Today the 25 Gigabit Ethernet Consortium announced the availability of a low-latency forward error correction (FEC) specification for 50 Gbps, 100 Gbps and 200 Gbps Ethernet networks.
High latency is a problem for performance-critical networks in applications such as high-performance computing (HPC), data center interconnect, machine learning, financial trading and others. The availability of a low-latency FEC allows high-speed Ethernet to be better suited for these applications, especially for HPC networks where other interconnect technologies are more prominent than Ethernet.
Five years ago, only HPC developers cared about low latency, but today latency sensitivity has come to many more mainstream applications,” said Rob Stone, technical working group chair of the 25G Ethernet Consortium. “With this new specification, the consortium is improving the single largest source of packet processing latency, which improves the performance that high-speed Ethernet brings to these applications.”

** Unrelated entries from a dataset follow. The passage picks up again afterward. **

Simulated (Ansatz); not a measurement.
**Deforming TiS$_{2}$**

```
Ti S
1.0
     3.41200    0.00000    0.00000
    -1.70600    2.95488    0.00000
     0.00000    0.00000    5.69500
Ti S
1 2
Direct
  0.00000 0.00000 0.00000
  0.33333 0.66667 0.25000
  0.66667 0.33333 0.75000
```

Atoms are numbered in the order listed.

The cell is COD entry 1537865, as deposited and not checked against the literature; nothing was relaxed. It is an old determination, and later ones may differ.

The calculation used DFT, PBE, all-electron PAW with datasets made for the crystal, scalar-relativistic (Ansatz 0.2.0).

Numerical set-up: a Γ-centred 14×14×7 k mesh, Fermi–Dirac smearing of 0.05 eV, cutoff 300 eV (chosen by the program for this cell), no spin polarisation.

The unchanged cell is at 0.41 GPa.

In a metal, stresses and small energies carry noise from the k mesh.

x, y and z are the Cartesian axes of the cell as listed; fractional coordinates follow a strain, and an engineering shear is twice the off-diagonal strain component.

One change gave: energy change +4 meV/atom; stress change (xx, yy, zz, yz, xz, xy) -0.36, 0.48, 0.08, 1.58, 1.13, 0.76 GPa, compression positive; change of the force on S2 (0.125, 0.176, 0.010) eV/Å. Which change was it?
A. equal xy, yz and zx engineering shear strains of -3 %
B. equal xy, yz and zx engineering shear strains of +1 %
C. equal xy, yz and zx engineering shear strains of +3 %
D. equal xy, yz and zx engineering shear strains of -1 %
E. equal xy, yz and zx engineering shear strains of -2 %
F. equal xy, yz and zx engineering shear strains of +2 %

FEC is a major source of latency in a switched network and the new specification cuts FEC latency approximately in half. This will have a significant impact on overall physical layer latency, in particular for hyperscale datacenter networks comprised of a large number of nodes, with multiple hops between servers.
The specification allows NEMs to optionally use a shortened codeword FEC variant – RS (272, 257+1, 7, 10) that replaces the IEEE 802.3cd and 802.3bs standard FEC.
The shortened codeword contains 272 x 10-bit symbols rather than the 544 x 10-bit symbols originally specified. Nothing else changes in the symbol distribution process from the output of the encoder to the FEC lanes in the new FEC, but that process is implemented more quickly due to the shortened codeword.
“The value of having a standard extends to ensuring multi-vendor product interoperability and ecosystem,” said Tim Lustig, marketing chair of the 25G Ethernet Consortium. “To ensure specification conformance and interoperability, testing will be held at future plugfests the consortium regularly conducts at the University of New Hampshire InterOperability Laboratory (UNH-IOL).”
The original FEC standards are designed to maximize data integrity and minimize data packet retransmissions due to packets or data that are lost or corrupted in transmission. In simulations conducted by the consortium using the new FEC standard, copper cable lengths of up to 2m and fiber cable lengths up to 30m can be supported. To ensure high data integrity, the consortium recommends that the new FEC be used only on engineered data connections.
The specification is now available for implementation by switch chip manufacturers.